What got me thinking was a previous discussion in which I complained about the nature of schemas and particularly the notion of datatyping XML and decided that the only real utility of schema was in mapping XML to objects.
Then Vaster made some really smart observations on the nature of schema. He concluded that a schema does carry semantics. In fact he declared that the majority of XML implicitly must carry semantics because XML is a serialization format for well-defined, semantically-understood things. I'm not sure if I agree with this statement, but if you do then there are consquences and it'd be interesting to explore these consequences.
Weakliem introduces two important notions: the idea of a 'document' vs an 'object' and of strongly typed data vs operations on data. These are both ideas which seem to pop up everywhere, particularly in the REST and RDF worlds.
I think the first distinction is valid. A document is an object on which the only valid operation is 'read' (analagous to HTTP GET) and that operation is idempotent (it causes no change on the object). An object (in the OO sense) is an object which exposes operations that are not idempotent. This also reminds me of the distinction between 'data' and 'information'.
The second distinction is not so valid. I don't think there's such a thing as 'untyped' data. All information (and by extension all XML) must be typed. The type may change (sometimes '7' is an integer representing an order quantity, sometimes it's a string describing the name of a movie) but it's always there, implicitly or explicitly, and if it's somehow not, what you've got is nonsense (or, as others might say, a meaningless sequence of numbers). This might not make too much sense, but it's true. I'd go even further and say that every meaningful XML document, regardless of whether it declares a schema and regardless of whether the declared schema exists or not, must follow a schema though that schema may be 'implicit' in the document structure.
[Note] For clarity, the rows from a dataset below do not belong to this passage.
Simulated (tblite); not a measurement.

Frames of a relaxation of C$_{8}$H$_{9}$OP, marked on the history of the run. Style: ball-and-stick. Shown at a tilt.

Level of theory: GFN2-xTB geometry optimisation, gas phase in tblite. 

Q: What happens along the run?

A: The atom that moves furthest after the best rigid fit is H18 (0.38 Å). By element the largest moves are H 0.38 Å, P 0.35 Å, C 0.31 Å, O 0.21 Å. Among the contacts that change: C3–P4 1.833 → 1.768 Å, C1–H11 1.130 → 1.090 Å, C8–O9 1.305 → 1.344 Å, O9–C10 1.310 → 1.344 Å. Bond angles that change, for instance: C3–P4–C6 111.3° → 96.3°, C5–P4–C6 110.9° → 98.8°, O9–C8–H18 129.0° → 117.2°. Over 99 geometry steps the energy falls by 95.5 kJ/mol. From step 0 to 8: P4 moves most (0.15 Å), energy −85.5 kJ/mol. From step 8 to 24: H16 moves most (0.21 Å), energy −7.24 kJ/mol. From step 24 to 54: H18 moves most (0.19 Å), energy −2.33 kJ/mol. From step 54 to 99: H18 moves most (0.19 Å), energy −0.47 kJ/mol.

Now if all data is implicitly strongly typed (because untyped data isn't data) then I might say the existence of a strong (that is well-understood) type implies that I can perform non-idempotent operations upon that data. For example if a schema tells me that the value of an attribute must be an integer between 1 and 10 then it follows that anywhere I see that attribute I can change its value to an integer between 1 an 10. For the case of air availability documents, if I'm told that an element contains a flight number then it makes sense that I should be able to perform flight number operations on that element such as booking it or retrieving information on it. So I might conclude that an air availability document, (and indeed any document typed by a schema and since all documents are at least implicitly typed by a schema then I really mean all documents), does indeed represent a type of object.
I'm not sure if I'm ready to make this conclusion yet but to some extent I think it may be inevitable. I don't think you can talk about data without talking about operations on that data. If this is the case, the OO paradigm does in fact supercede all other paradigms, including the document-centric XML paradigm.
This is all very interesting because I was just talking to a colleague about whether the HTTP protocol is 'complete' or needs to be seriously extended. I think HTTP is complete and I might 'prove' this by going backwards, deriving operations from data. If I saw an URL (the data) on the side of a bus, I think I could naturally derive the GET method. Once the GET method exists, PUT and DELETE follow. POST would be a hack but a useful one which I'd stumble upon sooner or later. Except I would probably change the fundamental verbs to READ, WRITE, DELETE and EXECUTE. The point is I can start with the data and work backwards to operations on that data.
I guess what I'm trying to say is that while Schemas were not meant to define semantics but they do. They define a strong type and they define a context (through the namespace) -- this is probably enough.
Anyways back to work. #
HTTP Resource Identification
Consider a small example: suppose that Culinary Press establishes
Very, very, very interesting point. #
Basic XML and RDF techniques for knowledge management, pt 7
Uche Ogbuji takes a moment to review in a broader context the relevance of the XML/RDF techniques he has been presenting. He discusses the importance of XML/RDF interchange, of specialized RDF query, and of applying lessons from RDF modeling to overall application development. He also shows how this thread of the Thinking XML column relates to the parallel thread on developments toward semantic transparency.#
RDF & Schema Data Typing
Is this a good idea? I have my doubts. There seems to be two schools of RDF users emerging: those who are interested in using RDF to store concrete data (I call them the personal information managers) and those who are interested in using RDF to define relationships between URIs. I'm part of the second group but clearly, now that data typing is being introduced, the first group is winning. I'm not sure why this is... perhaps because people have so many different notions of what constitutes 'metadata'. My doubts about RDF's ability to solve the metadata exchange problem are still growing. Perhaps RDF simply attempts to do too much. I know the failure to distinguish between attributes (of an instance object) and relations (between two sets of objects) is a major flaw in my opinion. #
More on Schemas and Schema Inheritance
Schema doesn't map to a class in OO.
Technically this is true, but I'm not sure it's 100% true anymore. There are a lot of tools out there that will consume a class and spit out a schema or will consume a schema and spit out a class. This may be approaching the 90% barrier. If it's true that 90% of the time that I'm writing/using a schema it's a schema that's tightly correlated to a class then I'd say a particular schema instance within a namespace does map to a class.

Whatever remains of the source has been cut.